The first section will be devoted to describing the institutional framework of the Livros dos Manifestos, simultaneously making a comparison with Spain, which did not lose its relative homogeneity in spite of the changes introduced by legislative procedures. In the second section, a further comparison will be made between the conclusions obtained through this official source and the results already provided by other studies.
The period under scrutiny is that between 1720 and 1807. The beginning of this time scale is explained by the policy of centralization that was introduced in 1720 when a 1% tax first began to be levied on the value of the gold transported across the Atlantic Ocean. The Livros dos Manifestos ended in 1807, a fact that is not unconnected with the transfer of the Court to Brazil in the following year. For a few years, Lisbon ceased to be the Empire’s central place of reference and a new cycle had begun. Gold ceased to be a source of tax revenue for the budgets of the Portuguese state.

 

1. The production of the official source: Livros dos Manifestos

The payment of the 1% levy on gold was recorded in the Livros dos Manifestos do 1% do ouro do Brasil, which used to be carried on the carracksescorting the fleets. These books were later kept in the Lisbon Mint House, where the gold carried on ships coming to Portugal had to be taken. Despite the fact that the system of sailing in fleets finished in 1765 (Charter of September 10), the series continued until 1807. The need for the fiscal control of precious metal cargoes explains this continuity.
From 1720, the Manifestos, ledgers written by scribes traveling on the carracks of the fleet, registered the remittances of gold belonging both to the private agents and to the state. Those transporting gold under the system of compulsory escort paid 1% to the Lisbon Mint House. This levy was paid when the recipient (either in person or represented by his proxy) collected the gold sent from Brazil. This tax was fixed and justified by custom, for it was written that “the payment of a 1% commission was customary for Masters and Officers of Merchant ships.”5 In this way, the payment of the tax was based upon a common practice in the transportation of goods.

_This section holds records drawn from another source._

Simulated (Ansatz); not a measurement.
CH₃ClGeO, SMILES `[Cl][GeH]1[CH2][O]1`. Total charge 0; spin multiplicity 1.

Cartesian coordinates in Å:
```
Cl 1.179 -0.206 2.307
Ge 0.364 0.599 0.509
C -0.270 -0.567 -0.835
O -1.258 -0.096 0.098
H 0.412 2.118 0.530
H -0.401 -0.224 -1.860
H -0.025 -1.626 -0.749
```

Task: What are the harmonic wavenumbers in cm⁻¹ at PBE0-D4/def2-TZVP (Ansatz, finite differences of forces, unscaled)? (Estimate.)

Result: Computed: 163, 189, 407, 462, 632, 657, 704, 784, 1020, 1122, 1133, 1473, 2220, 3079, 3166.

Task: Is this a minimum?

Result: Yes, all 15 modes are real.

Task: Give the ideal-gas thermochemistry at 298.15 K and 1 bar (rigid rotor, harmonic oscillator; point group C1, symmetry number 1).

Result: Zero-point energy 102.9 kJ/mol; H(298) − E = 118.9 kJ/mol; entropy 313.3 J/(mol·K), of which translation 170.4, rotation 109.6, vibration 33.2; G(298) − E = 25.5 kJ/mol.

This 1% payment on the gold transported also marks a turning point in the quality of the source. Despite the fact that the Livros dos Manifestos had existed since 1711, not only did these not exist in a printed form, but the number of books sent was also insufficient to ensure the recording of all the quantities of gold brought from Brazil. Apart from this, the ledgers kept until 1720 were not homogenous, since some scribes kept them in chronological order, while others kept the registers in alphabetical order, sometimes starting with the sender and on other occasions with the agent (Russell-Wood, 1983: 705). In this way, the payment of the 1% tax not only instituted a greater control over the gold which arrived in Lisbon, but it also made it compulsory to keep the registers in accordance with a printed model.6 The gold was carried in safes and therefore each Livro de Manifestos (see Figure 1) referred to a safe in which two hundred or more deliveries of gold were kept. The permission to transport gold outside the safes, granted in February 1736, did not imply any alteration in these ledgers, for these merely referred to such gold through the expression “outside safes”. In this case, the captains or other officers of the ship received the 1% beforehand at the time of departure from Brazil or when the gold was presented on board the carracks. This tax was delivered at the Lisbon Mint House when the fleets arrived. However, the permission to transport gold outside safes was limited to either gold coins or worked gold.
The organization and type of entries made in the Livros dos Manifestos make it possible to obtain a complete set of information about the gold circuits: the ports of origin—Rio de Janeiro, Baía, Pernambuco, and after the 1750s also Grão Pará and Maranhão, Pernambuco and Paraíba—the name of the carrack and the vessels, and a complete report of the final delivery with a vast range of information both in quantitative and qualitative terms. The quantitative information covers the quantity of gold carried and the form it took—worked gold, dust, bars or coins—regularly specifying the number of coins and their face value. The qualitative information organized data according to the agent(s) involved in each remittance – sender, recipient(s), proxy(ies). This source allows us to consider two main aspects: a study of the management of the networks of merchants involved in gold flows and a quantitative approach to the remittances received either by the state or by private agents. This separation of the recipients gives us new leads into the study of other themes, such as the fiscal costs incurred in colonies during the mining period, as well as a reassessment of Atlantic and Portuguese fluctuations related to the influx of gold.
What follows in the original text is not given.